When Apple announced, four years ago, that they would be releasing an iPhone SDK (for free) and opening an App Store where developers far and wide could peddle their creations, it became immediately clear to us that iOS (née iPhone) gaming was going to be huge. As developers jumped on board and began crafting titles for the platform, many noted that a game creation environment emerged that harkened back to the early-'80s home computer days when a single developer could sit down with an idea, bang out some code, and sell his game at the store down the block -- a floppy wrapped up nicely in a zip-lock bag. The barrier to entry was, again, nil.

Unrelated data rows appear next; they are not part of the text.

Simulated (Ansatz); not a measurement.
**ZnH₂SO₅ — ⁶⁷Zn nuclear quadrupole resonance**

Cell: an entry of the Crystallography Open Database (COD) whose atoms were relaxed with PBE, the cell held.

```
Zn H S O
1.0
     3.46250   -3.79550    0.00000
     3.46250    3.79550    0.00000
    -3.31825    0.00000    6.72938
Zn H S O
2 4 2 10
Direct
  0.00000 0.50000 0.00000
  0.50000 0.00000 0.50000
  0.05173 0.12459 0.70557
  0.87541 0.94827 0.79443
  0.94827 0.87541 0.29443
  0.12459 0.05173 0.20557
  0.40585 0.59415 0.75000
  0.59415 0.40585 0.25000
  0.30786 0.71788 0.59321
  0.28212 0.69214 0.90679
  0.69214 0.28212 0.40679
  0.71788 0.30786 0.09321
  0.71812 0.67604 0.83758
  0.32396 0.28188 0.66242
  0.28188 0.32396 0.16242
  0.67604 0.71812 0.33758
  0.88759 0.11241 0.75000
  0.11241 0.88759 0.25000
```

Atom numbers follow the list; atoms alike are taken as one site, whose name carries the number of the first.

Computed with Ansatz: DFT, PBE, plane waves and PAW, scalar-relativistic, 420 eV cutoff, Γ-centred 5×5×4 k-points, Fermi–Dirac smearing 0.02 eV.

Plenty of major studios began porting iOS versions of their large console titles over, sure, but it's really been the wonderful indie developers out there, following that development model of olde, that have contributed most of what's really special to iOS gaming. It's also worth noting that a great many of the true App Store gems adhere to the gameplay model that was the standard back in those early days of video games, both in the home and in the arcade: simple gameplay that's instantly engaging, delivering "just one more game" fun in short play-sessions. They really knew how to do it way back when -- fields of encroaching Asteroids, a furiously barreling Centipede, the quick thinking demanded of a Missile Commander, and the battle with gravity that is Gravitar. Wonderful stuff.

I'm thrilled to report that something incredible has just been revealed that stands to generate gameplay opportunities for iOS gamers that marry that white-knuckle gaming excellence of decades past with the here and now of a particular mobile gaming platform. In perhaps the biggest news ever to come out of an iOS game studio, Seamus Blackley, co-creator of the Xbox, has formed the startup Innovative Leisure and has pulled together a team of famous designers from the Atari of the '70s and '80s to create original, new games for the "new arcade," which is this team's term for the iOS platform.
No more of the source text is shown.